House debates

Wednesday, 4 March 2020

Business

Rearrangement

6:02 pm

Photo of Mr Tony BurkeMr Tony Burke (Watson, Australian Labor Party, Shadow Minister for the Arts) Share this | Hansard source

They won't have. Look at the list. Every time we deal with a bill with substantive legislation—in this entire year we are yet to have a piece of legislation where we have had a division on the second reading. Everything that has been in front of us has been the ordinary business of government that is thrown up by the departments each year and that both sides of politics agree has to happen, but in terms of a government with a plan or with some sort of agenda there's nothing. When they want to change even the agenda of the day in parliament they don't even bother to give the minister a speech to say, 'Here's why.' I don't blame the member of the executive at the table; it's not his job to choose all the words. Someone should have given you something you could have read out on why we're delaying dealing with multinational tax avoidance. It's a serious thing to put off. It's a serious decision of the parliament to decide that multinational tax avoidance won't be dealt with today. We had Monday where we dealt all day—all day—with whether or not we would pay bills that everybody agrees have to be paid. We had Tuesday where we dealt—all day—with whether or not we would pay bills that everybody agrees have to be paid. In the first half of today we dealt with whether or not we would pay bills that automatically have to be paid. We spent the debate for the entirety of last week—

Mr Falinski interjecting

You know you've been warned. You know there's probably a vote coming up. Can I encourage you to keep interjecting on me? I'd love it. I shouldn't have told him that, Deputy Speaker Claydon. That one's on me. But, after all of last week, where once again we were not dealing with substantive legislation, where the question before the chair was whether or not appropriations should be paid, the government now gets to, first, an education bill where the only controversial issue on it, in terms of whether the bill will be supported or not, was whether the third reading should take place today or tomorrow. That was the only issue.

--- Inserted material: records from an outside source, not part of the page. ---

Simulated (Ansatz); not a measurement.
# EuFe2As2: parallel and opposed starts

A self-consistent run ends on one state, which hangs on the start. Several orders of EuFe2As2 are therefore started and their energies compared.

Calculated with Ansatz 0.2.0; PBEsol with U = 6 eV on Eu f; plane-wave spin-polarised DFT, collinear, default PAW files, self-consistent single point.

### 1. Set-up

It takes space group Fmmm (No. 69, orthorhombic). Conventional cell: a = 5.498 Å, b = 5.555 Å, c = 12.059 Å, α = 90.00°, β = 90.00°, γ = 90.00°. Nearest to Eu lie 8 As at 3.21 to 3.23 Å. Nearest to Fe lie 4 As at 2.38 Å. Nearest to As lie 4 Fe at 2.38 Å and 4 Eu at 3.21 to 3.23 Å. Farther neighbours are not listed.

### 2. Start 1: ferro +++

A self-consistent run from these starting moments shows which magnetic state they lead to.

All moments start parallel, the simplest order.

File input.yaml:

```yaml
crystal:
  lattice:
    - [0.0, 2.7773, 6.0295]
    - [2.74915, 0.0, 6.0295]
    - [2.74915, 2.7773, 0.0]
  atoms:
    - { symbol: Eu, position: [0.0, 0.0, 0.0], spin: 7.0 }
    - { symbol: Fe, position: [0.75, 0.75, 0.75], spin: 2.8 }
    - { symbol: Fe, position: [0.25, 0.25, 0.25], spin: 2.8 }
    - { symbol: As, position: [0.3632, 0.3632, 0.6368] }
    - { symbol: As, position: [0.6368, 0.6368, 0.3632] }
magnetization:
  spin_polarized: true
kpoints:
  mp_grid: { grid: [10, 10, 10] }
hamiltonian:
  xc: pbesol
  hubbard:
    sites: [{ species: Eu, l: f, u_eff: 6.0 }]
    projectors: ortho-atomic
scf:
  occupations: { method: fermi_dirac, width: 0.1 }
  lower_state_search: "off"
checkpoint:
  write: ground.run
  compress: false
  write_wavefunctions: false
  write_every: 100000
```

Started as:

Today, though, we now have legislation that deals with multinational tax avoidance and no-one from the government can tell us why they're putting it off. No-one from the government can tell us why it's been delayed. Some in the government had aspirations as to what they'd do when they became members of parliament. What happens when you get here? You discover your main job is to vote that the Leader of the Opposition be no further heard. There's an achievement. All those thoughts and policy ideas that came to you from constituents—all those people who would have gone to every one of you saying, 'Can't we do something about multinational tax avoidance?'—you find out now you're going to vote to put it off, and you don't even have a government that will tell you why.